SPMV and precaching improving speed of matrix vector multiplication


I implemted an CG Solver. The Solver is runing well, but the compute time isn’t so well. So I looked in the profiler an I saw that the matrix vector multiplication takes 94,5% of the hole time. So im trying to reduce this. My idea is to precache only these elements from x (Ax=y) witch I need to compute. But at the moment I have some problems to get the elemts in cache(in right position). Perphaps somebody has done something same and can help me. Here is my code:

//Matrix vector multiplication

__global__ void spmv_jd(const int num_rows,

                        const int* ptr, 

                        const int* indices, 

                        const computetype* data,

                        const computetype* x,

                        computetype* y



//Level 2 multiplication in shared memory and parallel reduction

  __shared__ computetype cache_sum[ 256 ]; //cache with size of threads per block

//Level 3 precaching of elments from x (Ax=y)

  __shared__ computetype cache_x [ 256 ]; //cache for elemts of input vector x

int	idx = blockDim.x * blockIdx.x + threadIdx.x;

  int thread_id = idx + blockIdx.y * gridDim.x * blockDim.x; // global thread index

  int warp_id = thread_id / 64; // global warp index

	int lane = thread_id & (64 - 1); // thread index within the warp

	 //one warp per row

	int row = warp_id ;

	if ( row < num_rows )


		int row_start = ptr [row ];

		int row_end = ptr [ row +1];


    //here I want to fill the cache only with these elements from x, witch I need to compute later

    cache_x [ threadIdx.x ] = 0;

     if(row_start + threadIdx.x < row_end )

	    cache_x [ threadIdx.x ] = x[ indices [threadIdx.x] ];  



//compute running sum per thread

    cache_sum [ threadIdx.x ] = 0;

		for ( int j = row_start + lane ; j < row_end ; j += 64)

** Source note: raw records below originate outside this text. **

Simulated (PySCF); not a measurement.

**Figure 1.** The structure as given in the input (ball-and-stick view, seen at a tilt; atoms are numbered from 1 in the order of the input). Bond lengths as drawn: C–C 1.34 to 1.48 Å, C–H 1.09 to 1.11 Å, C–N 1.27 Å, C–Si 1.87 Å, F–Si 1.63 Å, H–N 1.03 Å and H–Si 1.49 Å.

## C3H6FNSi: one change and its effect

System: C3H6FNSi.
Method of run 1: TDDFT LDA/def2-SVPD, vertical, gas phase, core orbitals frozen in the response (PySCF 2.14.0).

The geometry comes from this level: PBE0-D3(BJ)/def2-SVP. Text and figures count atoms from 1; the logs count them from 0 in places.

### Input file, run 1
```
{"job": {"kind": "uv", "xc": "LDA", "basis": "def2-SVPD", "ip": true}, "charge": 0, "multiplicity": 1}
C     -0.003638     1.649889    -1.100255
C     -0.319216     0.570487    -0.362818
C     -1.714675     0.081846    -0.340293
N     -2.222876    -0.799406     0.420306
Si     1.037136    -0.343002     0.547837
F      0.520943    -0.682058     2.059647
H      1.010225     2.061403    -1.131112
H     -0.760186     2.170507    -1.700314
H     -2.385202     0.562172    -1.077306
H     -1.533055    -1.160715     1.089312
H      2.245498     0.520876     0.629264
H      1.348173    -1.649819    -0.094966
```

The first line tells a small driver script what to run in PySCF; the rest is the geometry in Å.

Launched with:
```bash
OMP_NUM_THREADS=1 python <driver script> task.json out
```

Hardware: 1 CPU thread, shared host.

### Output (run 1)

		 cache_sum [ threadIdx.x ] += data [j] * cache_x[j]; //cache [ threadIdx.x ] += data [j] * x[indices [j]]; 



		 //parallel reduction in shared memory

if ( lane < 32) cache_sum [ threadIdx.x ] += cache_sum [ threadIdx.x + 32];

    if ( lane < 16) cache_sum [ threadIdx.x ] += cache_sum [ threadIdx.x + 16];

		if ( lane < 8) cache_sum [ threadIdx.x ] += cache_sum [ threadIdx.x + 8];

		if ( lane < 4) cache_sum [ threadIdx.x ] += cache_sum [ threadIdx.x + 4];

		if ( lane < 2) cache_sum [ threadIdx.x ] += cache_sum [ threadIdx.x + 2];

		if ( lane < 1) cache_sum [ threadIdx.x ] += cache_sum [ threadIdx.x + 1];




		//first thread writes the result

		if ( lane == 0)

		y[ row ] = cache_sum [ threadIdx.x ];



You seem to be using the wrong warp size - it should be 32, but I don’t see that making much difference to the way the code works. What GPU are you running this on? If you are using a Fermi card, I seriously doubt that user managed shared memory buffering will perform better than the hardware L1 and L2 caches. SpMV should be memory bandwidth bound. What sort of performance numbers are you getting in your code?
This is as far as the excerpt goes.